Welcome to Maternity Monday! Fear not: for the bump-free and the ‘no intention of being with bump any time soon’, normal service shall resume tomorrow. We’ve just come over a little bit pregnancy today. Call it the Kate Middleton effect. This is the first of three special posts: come back soon for an indispensable beauty guide from the brilliant Grace Timothy – beauty editor/guru and writer of the fabulous The Pregnant Beauty Guide. But, first up, because style is a subject so very dear to my heart (as my bank balance knows to its cost), I bring you the W&W guide to dressing your bump.
You’re pregnant? Congratulations! You are about to embark upon the best adventure ever. You are also about to embark upon Wardrobe Confusion.
Fancy looking like this?
Then avoid doing what I did when first pregnant, and temporarily forget how you actually dress. If you never wear pattern/dresses/a blazer over leather leggings/dunagrees, why on earth would you do so now?
I think of this when I see pictures of Kate Middleton (I cannot for the life of me remember to call her the Duchess of Cambridge. She looks exactly like a Kate Middleton to me) with her teeny weeny baby bump, attired in neat coats and wrap dresses. Now this is all very well and good for K-Middy – her default style setting is wrap dress (or variation thereof) with LK Bennett heels. But me? I had never worn a wrap dress before in my life.But at three months’ pregnant, without even looking pregnant, I bought a wrap-style dress. it was purple (I don’t wear purple); below the knee (I am too short to carry off below-the-knee frocks); it was perfectly nice. It just wasn’t me.
Lesson one: to thine own self be true. Adapt your style to fit your growing bump.
Further word to the wise: don’t rush into purchasing for your bump before you know what it’s going to look like. You can probably adapt a lot of what you already own (at least for the first trimester and possibly the second).
When I was about two months pregnant, I bought a fabulous maternity summer dress. (Never shop under the influence of horrid morning sickness, btw.) It was lovely. Except, come the summer, I was five months’ pregnant with a not-very-big bump which could be contained by my existing clothes. Basically, I just looked a bit fat. (Before you roll your eyes and log off, please note that I had morning sickness for seven out of nine months. Which was fun.) The lovely dress went unworn (until my gorgeous friend Fiona went to visit her parents during an Australian summer when the temperature hovered around 40 degrees – where said dress came in jolly handy).
Lesson two: do not advance purchase. I have friends who looked pregnant almost immediately, and others who looked like they’d had a large meal at seven months pregnant. You never know.

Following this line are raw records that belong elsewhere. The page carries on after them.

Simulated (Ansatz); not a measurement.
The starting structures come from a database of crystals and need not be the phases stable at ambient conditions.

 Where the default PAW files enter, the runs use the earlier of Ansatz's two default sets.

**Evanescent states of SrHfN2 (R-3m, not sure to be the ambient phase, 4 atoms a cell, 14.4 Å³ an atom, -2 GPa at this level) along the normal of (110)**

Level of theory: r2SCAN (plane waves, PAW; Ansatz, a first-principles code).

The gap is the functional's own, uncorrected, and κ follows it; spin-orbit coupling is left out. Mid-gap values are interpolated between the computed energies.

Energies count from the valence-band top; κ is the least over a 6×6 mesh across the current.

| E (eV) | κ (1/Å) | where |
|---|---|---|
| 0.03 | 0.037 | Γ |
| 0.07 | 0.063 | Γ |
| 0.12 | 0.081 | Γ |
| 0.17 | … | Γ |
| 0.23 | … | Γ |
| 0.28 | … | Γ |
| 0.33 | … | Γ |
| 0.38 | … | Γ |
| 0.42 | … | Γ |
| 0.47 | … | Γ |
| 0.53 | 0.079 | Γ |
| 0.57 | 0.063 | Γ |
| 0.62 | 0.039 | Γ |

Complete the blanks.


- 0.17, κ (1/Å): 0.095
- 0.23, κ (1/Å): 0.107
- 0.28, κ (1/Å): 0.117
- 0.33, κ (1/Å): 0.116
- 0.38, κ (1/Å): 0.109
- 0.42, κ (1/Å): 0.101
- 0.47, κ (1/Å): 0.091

Lesson three: you don’t need much. Because you’ll probably want to burn everything come the end of your pregnancy (or at the very least put it away and not even think about it for a very long time. A bit like sex. (Possibly.)
Lesson four: you can wear (some of) what you’d usually wear – just size up. I refer to basics here: vest, t-shirts, leggings (you can buy maternity leggings, I just wore normal leggings below the bump). Buy long vests which you can layer under pretty, floaty/structured a-line (whatever works for you) tops when you first start showing.
Here’s the W&W, tried and tested guide to what we think you DO need. Budget and blow-out options included.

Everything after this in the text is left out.